Rare are the musicals that take on powerful questions of their time and yet are utterly brimming with charm. The Lincoln Center Theater production of South Pacific, directed by Bartlett Sher, does both, with distinction.
This is an American show to its fingertips. Yet it comes as a complete surprise to find that there is only one American in this entire cast, the Hawaiian-born Jodi Kimura, who is perfectly cast as Bloody Mary. The rest look and sound totally American. Most true-to-type of them all are the officers and men of the US Navy, with all the casual swagger and macho poses of popular imagination.
When the Seabees come bursting onto the stage with There is Nothin’ Like a Dame, the testosterone level breaks all records and the show goes into orbit. The smaller ladies chorus makes a quick riposte with I’m Gonna Wash That Man Right Outa My Hair and picks up the cudgels again winningly in Honey Bun after the interval. For Christopher Gattelli’s choreography is breathtakingly creative, riotous yet disciplined.
The New Hebridean island is simply evoked in Michael Yeargan’s sets, with a seascape bathed in Donald Holder’s ‘hot’ lighting and multiple blinds to shade rapid scene-changes. The captain’s office is decorated with a large map of western Polynesia, which further fires faraway fantasies.
The background is may be war in the Pacific, but race also rears its head here. Ensign Nellie Forbush, in love with French planter Emile de Becque, has serious reservations about his two Eurasian children (cutely played on Thursday by Sophia-Rose and Nicholais Kerry), while Lt Joseph Cable wonders how he can take an oriental wife home to the States. The show confronts both problems head on, but tactfully.
Matthew Camelle’s baritone is finely attuned to Emile’s arias: Some Enchanted Evening is romantic, but in This Nearly Was Mine he combines a fiery bite with subtle sarcasm that makes it the hit of the evening.
Samantha Womack as Nellie is the archetypal sweet girl-next-door, an ingénue who is not to be easily swayed. She is a natural creature of the stage. So it is a pity that her soprano never quite resonates fully, which undermines her emotional credibility, for example in A Wonderful Guy.

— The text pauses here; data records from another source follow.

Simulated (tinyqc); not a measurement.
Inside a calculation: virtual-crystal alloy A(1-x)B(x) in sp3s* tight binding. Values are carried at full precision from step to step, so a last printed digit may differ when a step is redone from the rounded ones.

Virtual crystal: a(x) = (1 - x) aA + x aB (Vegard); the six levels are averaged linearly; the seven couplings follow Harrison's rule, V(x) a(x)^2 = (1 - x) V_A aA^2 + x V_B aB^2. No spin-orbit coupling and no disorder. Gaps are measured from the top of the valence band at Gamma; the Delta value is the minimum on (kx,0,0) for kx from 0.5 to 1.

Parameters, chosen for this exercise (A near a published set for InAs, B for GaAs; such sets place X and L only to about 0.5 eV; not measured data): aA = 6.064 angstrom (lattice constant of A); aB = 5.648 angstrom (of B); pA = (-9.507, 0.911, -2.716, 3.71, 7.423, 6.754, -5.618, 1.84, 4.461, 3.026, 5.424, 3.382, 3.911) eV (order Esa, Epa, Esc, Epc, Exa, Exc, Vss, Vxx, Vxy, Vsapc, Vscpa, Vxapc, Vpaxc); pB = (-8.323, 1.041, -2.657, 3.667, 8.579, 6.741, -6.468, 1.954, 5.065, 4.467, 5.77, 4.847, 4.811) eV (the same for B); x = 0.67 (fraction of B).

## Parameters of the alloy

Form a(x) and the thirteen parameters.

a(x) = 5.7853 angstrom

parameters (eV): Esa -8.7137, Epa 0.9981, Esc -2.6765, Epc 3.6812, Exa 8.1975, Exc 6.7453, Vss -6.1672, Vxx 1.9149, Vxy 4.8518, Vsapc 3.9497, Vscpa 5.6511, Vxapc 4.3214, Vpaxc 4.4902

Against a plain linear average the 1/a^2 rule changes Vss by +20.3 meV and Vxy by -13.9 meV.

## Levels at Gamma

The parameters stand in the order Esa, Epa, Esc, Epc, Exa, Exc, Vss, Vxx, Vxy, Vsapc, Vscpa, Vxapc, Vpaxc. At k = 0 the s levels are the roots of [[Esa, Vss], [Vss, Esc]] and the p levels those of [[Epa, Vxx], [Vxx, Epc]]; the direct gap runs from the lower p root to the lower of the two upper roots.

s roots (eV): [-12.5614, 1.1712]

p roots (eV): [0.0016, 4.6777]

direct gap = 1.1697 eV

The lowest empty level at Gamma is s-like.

Daniel Koek’s Cable uses his pleasing tenor intelligently, both in Younger Than Springtime and the sardonically racist You’ve Got To Be Carefully Taught. Elizabeth Chong is his seductive sweetheart, Liat. Alex Ferns is a supercharged Billis, but his rapid accent was unintelligible to all my companions.
Peter McCarthy sustains excellent continuity in his responsive orchestra, who revel in the seemingly endless hits of this exhilarating show. Please don’t miss it.